UK GDP was stronger than expected in the final three months of 2016, rising by a quarterly 0.6%, vs. the 0.5% expected. The annual rate of growth was confirmed at 2.2%, which is likely to make the UK one of the fastest growing of the major economies last year.

The key driver of growth was the service sector, which expanded by a healthy 0.8%, while agriculture, production and manufacturing decreased by 0.7%, 0.4% and 1%, respectively, adding nothing to this morning’s figure. The UK economy grew at a faster rate in the two months after Brexit, compared to the 2 months’ before the EU Referendum vote in June.

Every silver lining has a cloud…

Sullying these figures are some uncomfortable truths about the state of UK growth, which is looking dangerously unbalanced propped up entirely by services. The large one-off decline in sterling that we saw last year has not helped to boost our trade position, or boost manufacturing production, which fell a hefty 1% at the end of last year. This is a big problem for the UK economy going forward, as the outlook for the consumer is set to darken later this year as rising inflation and Brexit uncertainty start to become a concern for the consumer.

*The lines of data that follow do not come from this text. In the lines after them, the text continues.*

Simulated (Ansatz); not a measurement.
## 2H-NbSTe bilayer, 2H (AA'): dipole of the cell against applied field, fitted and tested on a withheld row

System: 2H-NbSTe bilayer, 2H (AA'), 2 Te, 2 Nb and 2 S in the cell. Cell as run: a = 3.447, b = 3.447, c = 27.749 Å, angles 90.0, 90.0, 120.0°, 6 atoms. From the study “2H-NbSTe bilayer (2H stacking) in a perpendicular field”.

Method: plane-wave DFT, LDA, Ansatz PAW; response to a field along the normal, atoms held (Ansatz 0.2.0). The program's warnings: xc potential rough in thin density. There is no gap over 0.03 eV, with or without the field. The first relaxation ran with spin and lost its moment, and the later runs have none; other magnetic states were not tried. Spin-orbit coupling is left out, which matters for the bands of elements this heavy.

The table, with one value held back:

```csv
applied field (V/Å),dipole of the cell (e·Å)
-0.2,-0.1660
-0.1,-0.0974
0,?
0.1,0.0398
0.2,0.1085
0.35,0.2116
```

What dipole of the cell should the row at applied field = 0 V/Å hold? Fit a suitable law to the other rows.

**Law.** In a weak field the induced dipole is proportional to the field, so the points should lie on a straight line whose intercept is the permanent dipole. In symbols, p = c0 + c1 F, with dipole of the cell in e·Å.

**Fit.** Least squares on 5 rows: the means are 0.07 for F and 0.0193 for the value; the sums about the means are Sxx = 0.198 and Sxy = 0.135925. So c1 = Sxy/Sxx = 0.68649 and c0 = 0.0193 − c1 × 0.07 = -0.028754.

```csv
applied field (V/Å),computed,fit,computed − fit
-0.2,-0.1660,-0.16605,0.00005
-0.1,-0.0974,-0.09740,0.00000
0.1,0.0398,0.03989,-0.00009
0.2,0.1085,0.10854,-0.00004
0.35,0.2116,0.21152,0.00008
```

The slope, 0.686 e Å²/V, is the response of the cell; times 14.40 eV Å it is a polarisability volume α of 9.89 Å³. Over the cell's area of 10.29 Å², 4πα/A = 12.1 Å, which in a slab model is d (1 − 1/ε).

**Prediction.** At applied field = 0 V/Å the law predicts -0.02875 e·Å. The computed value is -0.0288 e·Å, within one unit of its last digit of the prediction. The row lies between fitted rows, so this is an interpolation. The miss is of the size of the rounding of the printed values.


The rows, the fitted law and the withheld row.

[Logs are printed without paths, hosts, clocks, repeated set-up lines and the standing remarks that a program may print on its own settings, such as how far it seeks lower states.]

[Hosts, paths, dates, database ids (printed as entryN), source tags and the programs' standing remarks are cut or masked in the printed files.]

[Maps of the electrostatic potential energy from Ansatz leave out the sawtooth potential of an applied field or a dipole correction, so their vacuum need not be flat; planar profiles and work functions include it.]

The pound has sold off on the GDP report, even though it beat expectations. The service sector was strong, but other sectors performed worse than expected, which, as explained above, does not bode well for growth going forward. Today’s move in GBP/USD suggests that 1.2670 is near term resistance, however, while we remain above the 100-day sma at 1.2507, the outlook for GBP is constructive, ahead of key resistance at 1.28, which could trigger a sharper sell off.

Overall, this report is significant for a few reasons:

  1. * Although the UK economy may have been the best performer in the developed world last year, 2017 is a new epoch, and Brexit risks to the economy are likely to materialise in the coming months.

  2. * The weakness in production and manufacturing suggest that the UK economy has been propped up entirely by the services sector and the consumer. The UK economy’s resilience could be at risk if Brexit fears start to hit consumer confidence in the coming months.

  3. * If the consumer is to maintain its powerful position as a key driver of UK growth then household borrowing is likely to go up this year, which could hasten action from the BOE to lift interest rates, as borrowing levels are a key concern for the BOE Governor Mark Carney.

  4. * Inflation is also worrying Mark Carney and co. who seem more likely to hike rates on the back of a rising inflation threat than to cut rates to protect growth. Thus, if the economy does flag in the coming months the Bank of England may not be there to provide extra support, making a “hard landing” post-Brexit more likely.

Overall, the pound is looking beyond the headline GDP figure, and the market seems concerned about the sharp drop in the non-services sector of the economy. Once you delve into the detail, there are some disturbing truths about UK growth and its reliance on the services sector, which may become a casualty from Brexit.

The question for Theresa May and the government is does it protect its golden goose - the services sector - in the upcoming Brexit negotiations, or does it continue to provide support for the flagging industrial and production sectors? If the PM wants to see growth levels maintained in the coming month then they would be wise to protect services and the consumer.